Many years ago I spent a summer in Florida working for the Naples Daily News website. One of my jobs was to keep the hurricane section up to date – so I scoured state, county and federal government sources and wire stories to find every informative map that I could get my hands on. What we had available on the web back then pales in comparison to the information rich interface at Stormpulse.com.
The screenshot above is from the site, tracking Hurricane Gustav as it climbs up Louisiana, just missing New Orleans. It doesn’t take an information design expert to tell you that weather and disaster news can be expressed very effectively with maps. Stormpulse does a particularly good job, pulling together data from various sources including satellite cloud cover maps, ocean buoy data, and a large number of forecast models.

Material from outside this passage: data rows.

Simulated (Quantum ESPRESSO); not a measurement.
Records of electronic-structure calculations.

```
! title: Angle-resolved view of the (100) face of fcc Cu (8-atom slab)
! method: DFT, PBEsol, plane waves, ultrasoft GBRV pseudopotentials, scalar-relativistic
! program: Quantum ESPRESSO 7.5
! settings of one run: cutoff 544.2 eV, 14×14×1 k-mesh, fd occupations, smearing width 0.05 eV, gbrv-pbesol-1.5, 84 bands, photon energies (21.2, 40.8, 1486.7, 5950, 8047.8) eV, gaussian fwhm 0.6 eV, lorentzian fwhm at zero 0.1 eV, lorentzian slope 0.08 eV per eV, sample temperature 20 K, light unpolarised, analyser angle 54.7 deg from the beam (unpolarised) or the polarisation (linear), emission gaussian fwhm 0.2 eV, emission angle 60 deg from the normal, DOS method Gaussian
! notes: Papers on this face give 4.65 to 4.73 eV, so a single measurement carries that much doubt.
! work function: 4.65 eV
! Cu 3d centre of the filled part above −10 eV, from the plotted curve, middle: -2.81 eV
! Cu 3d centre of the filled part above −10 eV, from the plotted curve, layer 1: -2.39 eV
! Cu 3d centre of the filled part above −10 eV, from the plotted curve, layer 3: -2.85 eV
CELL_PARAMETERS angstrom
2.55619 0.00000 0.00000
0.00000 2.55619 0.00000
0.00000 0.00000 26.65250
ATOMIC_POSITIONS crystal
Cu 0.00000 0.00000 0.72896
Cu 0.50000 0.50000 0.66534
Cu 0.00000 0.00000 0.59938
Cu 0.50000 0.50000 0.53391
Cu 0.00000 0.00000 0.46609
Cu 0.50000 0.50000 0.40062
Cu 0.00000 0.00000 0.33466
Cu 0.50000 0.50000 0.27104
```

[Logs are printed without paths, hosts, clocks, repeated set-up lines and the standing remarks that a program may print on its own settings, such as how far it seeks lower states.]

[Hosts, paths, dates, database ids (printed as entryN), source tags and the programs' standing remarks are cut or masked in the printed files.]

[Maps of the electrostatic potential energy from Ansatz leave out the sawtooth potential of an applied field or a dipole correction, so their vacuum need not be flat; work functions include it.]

The site also keeps some historical data on file, which was something I’ve found particularly perplexing when checking out storm maps in the past (I admit I’m a bit of a weather geek too). Especially back in the days of pre-rendered maps, why wouldn’t you store everything and make it available to users? Hurricanes might seem like very time-bound events, but they can cause profound changes in people’s lives that resonate for decades to come, and historical data can be useful in predicting future storms.
Another interesting thing to note is that they are not using the Google Maps API, which seems to be the go-to API for many web mapping efforts. In fact they offer and API of their own, although it’s limited to embedding self-contained maps.